Anectdotal Evidence

3 12 2008

Winter makes me think more, so it seems. Or perhaps the fact that I have lost my iPod charger means that I have no choice but to get lost in my thoughts when I’m waiting for a bus, or sitting on that bus when it eventually arrives, and the habit remains even when I get home.

I was reading a comment on some news article, I think, about someone who had changed their appearance and then achieved success, when I started thinking about an event which happened four years or so ago, and which seems to have shaped, to some degree, who I now am. I opened TextEdit and started to write the following;

I remember the day I started identifying as a feminist. I think it was year eleven, and although I can’t remember the context (I think it was some work/ business workshop), we had a seminar with a woman. I think she was some kind of make up seller, or perhaps just a business woman; and the seminar was about how to present yourself. We all sat down in a classroom in the sixth form block, and she started to tell us how we needed to use what we had to take advantage of the situation. I imagine it was a Friday, I imagine I was tired and looking forward to going out that night with my friends, letting her wash over me.

Saying that we had to use what we had, as women, we had to use our looks. What had begun as a ‘wear smart clothes, looking presentable is important, you need to come over well’, had become the fact that women could only get ahead in business by looking good. Not only get ahead of men, but get ahead of women. I woke up from my Friday daze, thinking ‘this is not right’. She carried on, twittering away about how looking good in the workplace is important. At this stage, someone, it may have been me but it may not have been, asked about interviews.

I wouldn’t hire anyone who didn’t wear make-up”, and she giggled. Anger rose in my throat. Was I not to be valued on my skills, my wit, my merit as a person, not as a decorative object? According to her, skills can only get you so far. A good CV will barely get you into the office, apparently. I don’t know if I argued back or not, but watched her show us how to apply blusher and lip-gloss, thinking to myself, ‘this is not how it should be’. I remember going home and raging about it to mother, who agreed.

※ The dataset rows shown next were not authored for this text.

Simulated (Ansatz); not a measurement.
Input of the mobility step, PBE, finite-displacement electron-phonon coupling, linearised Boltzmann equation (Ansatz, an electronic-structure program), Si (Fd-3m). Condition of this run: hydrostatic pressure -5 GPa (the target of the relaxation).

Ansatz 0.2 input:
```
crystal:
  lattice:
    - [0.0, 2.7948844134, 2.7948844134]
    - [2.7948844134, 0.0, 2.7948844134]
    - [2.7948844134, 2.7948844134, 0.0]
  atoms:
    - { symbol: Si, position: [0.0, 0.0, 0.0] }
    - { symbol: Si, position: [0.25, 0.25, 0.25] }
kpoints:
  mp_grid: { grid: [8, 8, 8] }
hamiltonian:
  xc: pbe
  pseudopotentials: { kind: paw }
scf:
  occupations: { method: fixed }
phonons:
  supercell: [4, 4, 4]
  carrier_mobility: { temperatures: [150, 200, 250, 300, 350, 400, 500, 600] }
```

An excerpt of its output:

Whether the world is a superficial place or not, I didn’t want to be part of that, and I still don’t. I don’t want to be judged by how pretty I am. Now, I enjoy looking nice, I wear make-up, I buy expensive clothes; but not to make myself attractive to men, nor to make myself attractive to get ahead in life. From that point on, I did a bit of research, started becoming more aware of what was going on in the world. And I thought about this seminar and what it said to me and the other girls in the classroom. Women are worth more than how they looked, and shouldn’t need to wear foundation or a short skirt to compete with men for a position in the workplace.

I guess the make-up lady didn’t achieve her aims that day, but she did inspire me to become part of something bigger and better.